Processing time zones from latitude longitude at high scale

Michael Troehler
Teemo Tech Blog
Published in
4 min readNov 30, 2017

--

Written by Michael Troehler & Guillaume Charhon

Teemo is the Drive-to-Store marketing platform that is revolutionizing retail advertising.

We combine a deep understanding of offline consumer behaviour and algorithmic learning to produce measurable, highly accountable in-store visits. Having the correct time zone is critical to correctly measure in-store visits. By entering into new international markets, we needed to match each event with its time zone. Since we couldn’t easily change the anonymous data coming to us, we needed to reprocess all our past events and the current ones in real time.

Searching for a time zone lookup library

We had to find a fast and accurate library which provided the time zone for a given latitude and longitude.

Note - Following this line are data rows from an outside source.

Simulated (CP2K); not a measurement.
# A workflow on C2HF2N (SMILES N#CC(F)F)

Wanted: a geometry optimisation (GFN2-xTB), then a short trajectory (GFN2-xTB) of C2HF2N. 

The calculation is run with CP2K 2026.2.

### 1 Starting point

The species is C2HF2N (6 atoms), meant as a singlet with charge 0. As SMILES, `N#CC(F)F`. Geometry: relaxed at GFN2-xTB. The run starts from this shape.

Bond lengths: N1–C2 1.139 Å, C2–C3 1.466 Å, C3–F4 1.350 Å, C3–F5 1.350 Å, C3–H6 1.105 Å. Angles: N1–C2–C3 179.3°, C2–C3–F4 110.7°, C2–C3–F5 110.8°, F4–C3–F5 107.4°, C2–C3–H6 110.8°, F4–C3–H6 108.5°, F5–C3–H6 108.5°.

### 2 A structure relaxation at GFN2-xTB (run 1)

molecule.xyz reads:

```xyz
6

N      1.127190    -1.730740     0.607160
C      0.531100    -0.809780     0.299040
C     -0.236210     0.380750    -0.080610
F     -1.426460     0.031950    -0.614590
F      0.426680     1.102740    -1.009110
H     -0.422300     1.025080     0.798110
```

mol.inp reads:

The fastest library we found was java-tzwhere. This library loads and indexes the tz_world shapefiles in an R-tree structure. This library has two main drawbacks for us:

● It is limited only to time zones on land

● Even if the R-tree structure is balanced and the running time complexity is O (logMn) with M being the max number of entries each page can contain, the average lookup takes around 5 ms. It would have taken around 92 days to process 548,628,401,322 records on a 64 core instance.

Splitting the earth

We needed to find a way to use this library more efficiently. Our idea was to “split the earth” into small squares of a few kilometers each, in order to generate discrete data and to calculate the time zone on these squares.

The grid starts from (0,0) to (180, 360) degree, then you need to choose the granularity between points. We chose 5km, it represents 0.05 degree.

With this configuration we generated a grid with 25,920,000 points. (3,600 latitude and 7,200 longitude)

We built a geo zone generator which is available on our github.

The output file looks like this:

latitude,longitude

51.15,2.2
51.15,2.25
51.15,2.3
51.15,2.35

51.15,2.4
51.15,2.45
51.15,2.5
51.2,2.35
51.2,2.4
51.2,2.45

We scanned all the geo zones generated and assigned to each geo zone a timezone using java-tzwhere.

51.15,2.2,Europe/Paris
51.15,2.25,Europe/Paris

51.15,2.3,Europe/Paris
51.15,2.35,Europe/Paris
51.15,2.4,Europe/Paris
51.15,2.45,Europe/Paris
51.15,2.5,Europe/Paris
51.2,2.35,Europe/Paris
51.2,2.4,Europe/Paris
51.2,2.45,Europe/Paris

We then had a simple grid, with time zones assigned to all land. We still had a problem to solve. How to assign a time zone to islands which java-tzwhere could not find?

1. We built up the k-d tree with the previous file, but we filtered out the lines without time zones.

2. We re-scanned all the input files for each latitude/longitude that does not have a time zone and looked them up in the k-d tree to find out the nearest neighbor. If the nearest point is at a distance less than a factor (let’s say 1 kilometer), we set the nearest time zone to the current location.

We finally had a file with time zones on lands and islands!

Building the timezone lookup library

The last step was to create a library which gives you the time zone for a given latitude and longitude.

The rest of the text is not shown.